Radical Red Bull 2024 car design will taunt Mercedes

The RB19 is one of – if not THE – most successful F1 cars ever designed. With just two races remaining of the 2023 season, try yet be the case that the RB19 is the most dominant F1 car ever built and annoying for its creators but for one inexplicable blip in Singapore the 2023 Red Bull F1 car could have made a clean sweep of the 22 events held this year.

Its not just the historic records the RB19 in the hands of Max Verstappen has smashed which make it impressive, it is the persistent margin of 20-30 seconds gap to the rest of the field during a vats array of different Grand Prix circuit layouts which has impressed F1 engineers up and down the paddock alike.

 

 

F1 theory of convergence

Yet the RB19 was birthed during difficult times for the world champion racing team. A penalty of 10% reduction in aerodynamic testing hit Reed Bull just as they were about to enter the final testing phase towards the end of the 2022 season and into the busy winter months. The penalty was for breaching the cost cap limit back in 2021 by what was finally agreed to be a mere 0.37% overspend.

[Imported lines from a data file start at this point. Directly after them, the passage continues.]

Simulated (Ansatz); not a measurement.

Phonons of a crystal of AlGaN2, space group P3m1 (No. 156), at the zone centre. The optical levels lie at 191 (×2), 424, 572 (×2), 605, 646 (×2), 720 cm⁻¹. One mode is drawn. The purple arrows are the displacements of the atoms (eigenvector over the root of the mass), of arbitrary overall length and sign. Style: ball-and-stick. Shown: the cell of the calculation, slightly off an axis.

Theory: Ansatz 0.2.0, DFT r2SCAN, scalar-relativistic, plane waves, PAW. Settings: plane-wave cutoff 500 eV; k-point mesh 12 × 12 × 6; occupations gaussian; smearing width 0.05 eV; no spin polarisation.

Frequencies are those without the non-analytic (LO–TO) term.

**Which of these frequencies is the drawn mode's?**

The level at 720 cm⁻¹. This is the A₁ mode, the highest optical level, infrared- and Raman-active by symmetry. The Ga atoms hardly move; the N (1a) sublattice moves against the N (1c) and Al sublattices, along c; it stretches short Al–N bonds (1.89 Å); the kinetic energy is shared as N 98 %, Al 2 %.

Red Bull were already suffering a handicap on aero testing time because of their top of the table spot in the championship when the annual snap shot is taken. So for the 12 months during their overspend penalty, they had around a third less aero testing time than did Mercedes.

There is a theory in Formula One that the more stable the regulations are over a number of years that the teams will converge towards similar designs and the competition will increase. Though statistically this has not been proven to be the case since the turn of the millennium where F1 has seen periods of dominance never experienced during the 20th century.

Christian Horner has been propagating this theory as a sop to the naysayers who believe his team and Max Verstappen is damaging the sport with their obvious superiority. Further Horner has observed the competitiveness between the field in qualifying this season has regularly been the closest the sport has known in Q1 from top to bottom.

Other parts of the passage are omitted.